Citigroup Global Markets Asia has been slapped with a 57m Hong Kong Dollar (£5.4m) fine over failures in its role as sponsor for the listing of a gold mine.
The Hong Kong Securities and Futures Commission (SFC) said today that it had reprimanded and fined Citi after an investigation into its role as sponsor for the listing application of Real Gold Mining.
The SFC found that Citi had failed to conduct adequate due diligence on Real Golds customers and had failed to properly supervise its staff when carrying out sponsor work on Real Golds application.
Chinese miner Real Gold owns three gold mines in Inner Mongolia.
The SFC found that Citis due diligence in connection with Real Golds customers was inadequate. It said that Citi conducted all customer interviews by telephone on numbers provided by Real Gold without independently verifying the identities or details of the customers.
It also found that the members of the transaction team carrying out the due diligence were too inexperienced and not properly supervised.
The SFC said that mitigating factors included this being the first time Citi's work as a listing sponsor had caused concern and that the breaches concerned a small part of the listing work and were partially based on a decision to focus on production issues rather then customers.

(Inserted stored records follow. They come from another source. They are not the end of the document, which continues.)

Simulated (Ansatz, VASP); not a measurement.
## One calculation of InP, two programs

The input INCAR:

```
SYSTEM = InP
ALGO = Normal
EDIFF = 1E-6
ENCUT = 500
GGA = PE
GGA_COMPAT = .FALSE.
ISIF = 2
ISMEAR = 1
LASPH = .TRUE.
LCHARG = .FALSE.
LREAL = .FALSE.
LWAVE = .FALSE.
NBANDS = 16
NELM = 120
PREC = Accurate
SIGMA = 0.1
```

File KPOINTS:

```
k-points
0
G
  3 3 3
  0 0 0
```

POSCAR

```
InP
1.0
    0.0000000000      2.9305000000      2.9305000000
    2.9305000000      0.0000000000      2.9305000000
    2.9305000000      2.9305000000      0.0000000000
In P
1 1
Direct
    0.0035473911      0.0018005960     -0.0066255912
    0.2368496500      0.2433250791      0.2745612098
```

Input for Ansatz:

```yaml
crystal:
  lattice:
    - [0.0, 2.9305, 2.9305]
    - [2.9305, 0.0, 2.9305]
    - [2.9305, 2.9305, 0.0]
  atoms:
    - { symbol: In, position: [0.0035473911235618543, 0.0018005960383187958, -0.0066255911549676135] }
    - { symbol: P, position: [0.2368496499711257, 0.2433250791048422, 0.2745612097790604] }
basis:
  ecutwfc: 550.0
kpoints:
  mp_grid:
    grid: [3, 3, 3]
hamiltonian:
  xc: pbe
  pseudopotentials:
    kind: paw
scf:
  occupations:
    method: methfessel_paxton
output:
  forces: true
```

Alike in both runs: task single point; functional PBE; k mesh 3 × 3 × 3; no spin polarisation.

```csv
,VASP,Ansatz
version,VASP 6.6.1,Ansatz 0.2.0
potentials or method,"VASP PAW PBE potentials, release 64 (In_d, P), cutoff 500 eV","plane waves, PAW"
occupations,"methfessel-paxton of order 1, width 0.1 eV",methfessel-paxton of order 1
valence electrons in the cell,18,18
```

A spokesperson for Citi said: “Citi has agreed to resolve this legacy issue with the SFC relating to its work as sponsor to Real Gold Mining`s listing application in 2009. The resolution announced by the SFC today does not involve any license suspension and does not place any constraints on Citis business activities or on any individual in Hong Kong or elsewhere. Citi cooperated fully with the SFCs investigation and has already taken appropriate action to ensure that it meets its legal and regulatory obligations at all times.”